Changes in Reserve Requirements

In principle, the Federal Reserve has a third monetary policy tool at its disposal: it has the power to change, within statutory limits, the reserve-requirement ratio. This ratio specifies the amount of reserves that depository institutions must have for each dollar of deposits. Changes in the ratio alter the dollar amount of reserves that depository institutions must hold against their deposits; in other words, they affect their demand for reserves.

Changes in the demand for reserves can have the same effects as reducing the supply of reserves. A reduction in reserve requirements, for example, would mean that institutions would find that their existing reserves holdings are in excess of what they are required to hold under new, lower requirements.
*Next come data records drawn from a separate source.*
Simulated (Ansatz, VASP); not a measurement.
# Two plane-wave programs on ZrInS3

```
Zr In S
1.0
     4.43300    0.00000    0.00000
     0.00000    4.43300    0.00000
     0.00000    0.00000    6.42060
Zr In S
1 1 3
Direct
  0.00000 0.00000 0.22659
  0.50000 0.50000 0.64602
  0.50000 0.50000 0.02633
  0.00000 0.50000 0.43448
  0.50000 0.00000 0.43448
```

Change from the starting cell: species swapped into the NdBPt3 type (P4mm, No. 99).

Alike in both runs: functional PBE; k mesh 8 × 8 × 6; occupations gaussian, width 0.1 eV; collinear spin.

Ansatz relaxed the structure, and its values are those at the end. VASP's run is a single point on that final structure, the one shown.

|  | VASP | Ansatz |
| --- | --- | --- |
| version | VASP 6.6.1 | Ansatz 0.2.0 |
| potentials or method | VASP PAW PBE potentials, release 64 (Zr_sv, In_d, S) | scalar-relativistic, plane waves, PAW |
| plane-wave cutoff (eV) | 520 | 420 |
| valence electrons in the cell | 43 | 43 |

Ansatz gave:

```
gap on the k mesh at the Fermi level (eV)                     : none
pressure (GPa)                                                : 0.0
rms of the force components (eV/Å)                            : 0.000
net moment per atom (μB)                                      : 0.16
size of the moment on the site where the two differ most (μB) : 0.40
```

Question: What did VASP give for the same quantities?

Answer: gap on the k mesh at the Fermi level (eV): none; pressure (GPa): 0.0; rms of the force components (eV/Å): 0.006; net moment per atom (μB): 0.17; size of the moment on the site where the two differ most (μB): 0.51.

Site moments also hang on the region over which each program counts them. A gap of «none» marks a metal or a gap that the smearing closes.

Reducing reserve requirement therefore is equivalent to increasing the supply of reserves: it starts the process of multiple expansion of loans and deposits described earlier, and the process continues until the excess reserves have disappeared. By the same token, an increase in reserve requirements is equivalent to a reduction in reserve supply, causing a multiple contraction in deposits outstanding.

In current practice, changes in reserve requirements are seldom used to control money. They are considered too "blunt" an instrument in the sense that relatively small changes in requirements can produce large increases or decreases in money. Moreover, changes in reserve requirements can affect the profitability of depository institutions since they change the ratio of non-earning assets (reserves) to deposits in these institutions.